Dirty Projectors - Dirty Projectors

by Ben Gladman

A break-up album can be a powerful thing. To spend months of your life writing and recording songs about the end of a relationship, and then potentially years touring those songs, is a brave and draining move. For many, music is an escape; song writing is catharsis in a hard time. Imagine, then, if your partner had also been your bandmate, and that cathartic escape blocked. This is what makes Dirty Projectors such a unique experience. More than an album about the dissolution of a relationship, it is also an album about the disintegration of a band into its constituent parts.
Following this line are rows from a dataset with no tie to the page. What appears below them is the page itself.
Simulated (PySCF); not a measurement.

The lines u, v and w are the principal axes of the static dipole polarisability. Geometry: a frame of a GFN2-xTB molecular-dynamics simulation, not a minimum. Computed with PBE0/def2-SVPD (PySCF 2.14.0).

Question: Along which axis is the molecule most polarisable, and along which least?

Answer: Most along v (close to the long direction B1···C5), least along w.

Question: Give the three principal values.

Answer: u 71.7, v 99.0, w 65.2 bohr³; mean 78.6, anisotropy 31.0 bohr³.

David Longstreth started releasing music as Dirty Projectors in 2003, and has collaborated with a number of musicians for the six subsequent releases (this year’s being the eighth). Most notably, singer Amber Coffman first featured on the 2007 record Rise Above, and with her help the band produced some of its finest work in 2009’s cult-classic Bitte Orca and 2012 follow up Swing Lo Magellan. The new record is the first since then, and the first since Longstreth and Coffman’s break-up.

Central to this album is the name itself. Rarely do bands self-title their eighth album, and doing so here is a huge statement. It is simultaneously an act of defiance and self-definition, Longstreth keeping the name of his project even after Coffman’s departure (hence the apt choice of lead single in Keep Your Name), and also a comment on the relationships described in the album itself. Through the nine songs here, Longstreth approaches the various “projections” of each other that he and Coffman built up, and the ways these projections have been dirtied or destroyed in the course of their break-up.

Musically, too, the album is a departure from previous Dirty Projectors sound, although it contains curious points of contact with the past. For the most part, Longsreth has abandoned the intricate guitar work that underpinned much of his earlier work, as well as the vocal harmonies that Coffman and occasional collaborator Angel Deradoorian provided. Instead, the sound here can be compared to the evolution that other artists have made in 2016. Much like Bon Iver’s 22, A Million, Dirty Projectors makes use of a heavily glitched texture, relying on computerised instrumentation and dirty synthesisers to carry much of the melody. Another interesting similarity can be found in Frank Ocean’s Blonde. Longstreth’s music is indebted to R&B in much of its instrumentation and idiosyncrasies, but finds itself most aligned with Ocean in its consistent use of pitch-shifted effects; within the first few seconds of the album, Longstreth is already pitching his vocals down an octave.

The points of contact, however, do remain. Firstly, Longstreth samples his previous work, using the new context to juxtapose the love and sentiment expressed earlier with a newfound bitterness or at least ironic melancholy. For example, the sample of Impregnable Question is mangled in Keep Your Name, foregrounding its previously throwaway lyric of “we don’t see eye to eye”.  Longstreth also references works by other artists such as David Bowie in Death Spiral (“You’re so rock’n’roll suicidal”), Kanye West in Winner Take Nothing (“It’s just been 808s for the eight days”) and, most devastatingly, Peggy Seeger’s The First Time Ever I Saw Your Face in his song Up In Hudson. The highlight of the album, this song covers Longstreth and Coffman’s meeting at “the Bowery Ballroom stage”, detailing the relationship’s development before exploding into the brutal chorus: “Love will burn out, and love will just fade away”. These words are bellowed out among blaring horns that get the last word, and in the final instance segue into a dazzling, polyrhythmic instrumental outro.

If a new leaf tonally and sonically, these songs do at least fit into the Dirty Projectors’ oeuvre by virtue of structure and melody. Longstreth’s compositions are still recognisably his own, unique, startling and catchy, replete with unconventional rhythms and curious contrapuntal harmonies.

To return to my initial point on the name of the album, and its thematic significance, closer I See You perfectly sums up the themes encased in the record. “What held us together tears us apart,” laments Longstreth, over a gospel influenced organ (the opening line, “Heaven knows we’ve been to hell,” underscores this religious tone in a possible oblique reference to Milton). However, after all this heartbreak, Longstreth looks forward to the future with hope: “I remember and I will remain / Proud and glad you were in my life”. This album, then, isn’t overly bitter, but is instead a document of the desolation that even a good-natured break-up can bring.

Longstreth ends by singing that “The projection is fading away / And in its place I see you” and the sense of catharsis is immense. Through these 48 minutes, he has grappled with illusions and idealizations, but finally the projection is cleared.